I’m surprised I hadn’t heard about this case before it reached the appeals court level. The case is Truth v Kent School District and it involves a high school’s refusal to recognize a student Bible club based on the club’s requirement that members be Christians. The district court ruled against the Bible club and the appeals court just upheld that ruling (see text of the ruling here). I think this is clearly a wrong decision based on both statutory law and Supreme Court precedent.
This is similar to the various cases going on around the country on college campuses on whether a state-funded school can refuse to recognize religious groups and clubs. But at the high school level you have a statutory law that doesn’t exist at the university level, the Equal Access Act, which requires school recognition of religious clubs if they allow any other non-curricular clubs (this same law also requires schools to recognize Gay Straight Alliance clubs, of course) and forbids viewpoint-based discrimination against such clubs.
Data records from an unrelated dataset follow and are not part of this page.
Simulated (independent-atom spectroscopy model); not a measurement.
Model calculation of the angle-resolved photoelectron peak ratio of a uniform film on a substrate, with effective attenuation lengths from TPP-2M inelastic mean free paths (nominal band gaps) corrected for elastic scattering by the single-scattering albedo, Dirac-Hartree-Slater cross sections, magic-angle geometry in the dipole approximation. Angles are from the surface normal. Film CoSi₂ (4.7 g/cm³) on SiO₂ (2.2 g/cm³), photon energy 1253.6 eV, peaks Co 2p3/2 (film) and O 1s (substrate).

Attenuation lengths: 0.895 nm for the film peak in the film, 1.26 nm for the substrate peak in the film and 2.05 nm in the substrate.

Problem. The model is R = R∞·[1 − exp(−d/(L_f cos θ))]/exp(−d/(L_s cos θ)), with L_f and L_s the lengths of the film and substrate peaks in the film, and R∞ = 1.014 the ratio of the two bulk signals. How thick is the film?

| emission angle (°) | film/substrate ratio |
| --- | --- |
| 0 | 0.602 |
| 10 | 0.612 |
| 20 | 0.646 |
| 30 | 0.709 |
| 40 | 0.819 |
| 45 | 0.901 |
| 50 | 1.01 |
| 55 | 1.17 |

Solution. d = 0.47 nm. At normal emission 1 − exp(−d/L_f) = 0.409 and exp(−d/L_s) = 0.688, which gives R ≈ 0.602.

The Equal Access Act has been upheld as constitutional by the Supreme Court, so the question is how the court manages to get around that requirement in this case? I don’t really see how they did. First of all, the court concedes that other clubs at the school are allowed to engage in precisely the same sort of belief-based criteria for inclusion in those clubs:
As of April 3, 2003, there were thirty ASB-recognized clubs at Kentridge. There is no evidence of any Policy 2153 groups at Kentridge. While the record does not contain the charters of all the clubs, it appears that many of them have selective membership criteria, restricting membership based on both beliefs and conduct. Indeed, each charter application contains a section for “Membership Criteria.”
The Earth Corps, for example, requires members to show “interest and dedication toward environmental issues.” Similarly, the Key Club requires that members be “interested in service, qualified scholastically, of good character, possessing leadership potential . . . [and] willing to perform at least fifty hours of . . . service.” The Gay-Straight Alliance requires that students “must be willing to work towards the goals of the club” to be members. These goals include “bring[ing] GLBTQ [Gay, Lesbian, Bisexual, Transgendered, and Questioning] issues into the open, while working to decrease homophobia.” Other goals include “changing stereotypes” and “fight[ing] heterosexism and other forms of oppression.” The National Honor Society selects its members based on “outstanding scholarship, character, leadership, and service,” and requires them to “behave in a courteous and respectful manner, refraining from language and actions that might bring discredit upon themselves.” It also requires members to refrain from using or possessing alcohol or illegal substances. Participation in school sports requires maintaining a certain grade point average and attendance record, not using drugs or alcohol, and complying with the “sports code.” Finally, a
Men’s Honor Club and a Girls Honor Club also operate at Kentridge as ASB-recognized groups. Each club has gender exclusive membership.
Despite this, the court bizarrely then upholds the school’s authority to tell only this one group that they may not control their own membership and set rules on belief and action that non-religious groups are allowed to set. I cannot imagine how this can possibly be justified and the court doesn’t provide anything like a compelling argument for that conclusion. They take the position that the Equal Access Act only prevents the school from refusing to recognize a club based on actual speech that goes on at the meetings:
By its plain terms, the Act prevents only denials of access or fair opportunity or discrimination “on the basis of the religious, political, philosophical, or other content of the speech at [a club’s] meetings.” 20 U.S.C. § 4071(a). Therefore, once it is established that the secondary school receives federal funds and has created a limited open forum, the club must demonstrate two additional elements to prevail: 1) a denial of equal access, or fair opportunity, or discrimination; 2) that is based on the “content of the speech” at its meetings.
But then in the very next paragraph, they clearly recognize that such refusal cannot be based on a flimsy pretext:
The District has denied Truth ASB status not because of the religious “content of the speech,” but rather because of its discriminatory membership criteria. The Act does not define “content of the speech,” but that phrase has a particular meaning in First Amendment jurisprudence. We have held that “whether a statute is content neutral or content based is something that can be determined on the face of it; if the statute describes speech by content then it is content based.” Menotti v. City of Seattle, 409 F.3d 1113, 1129 (9th Cir. 2005) (quotations and citation omitted). Similarly, a “restriction on expressive activity is content-neutral if it is . . . based on a non-pretextual reason divorced from the content of the message attempted to be conveyed.”
But what is the non-pretexual reason for the school’s refusal to recognize the club? The school certainly cannot claim that it has a compelling duty to prevent clubs from controlling their membership on the basis of belief or actions because they allow other clubs to make such rules of admission and still grant those clubs full recognition. If a school allows all non-religious clubs to make such rules and still get full recognition but refuses to allow a religious club to do so, how is this not a pretext rather than a justification? And how is it not a form of content-based discrimination itself? This is a very poor ruling. I hope they appeal to the Supreme Court and I hope the Court reverses the outcome.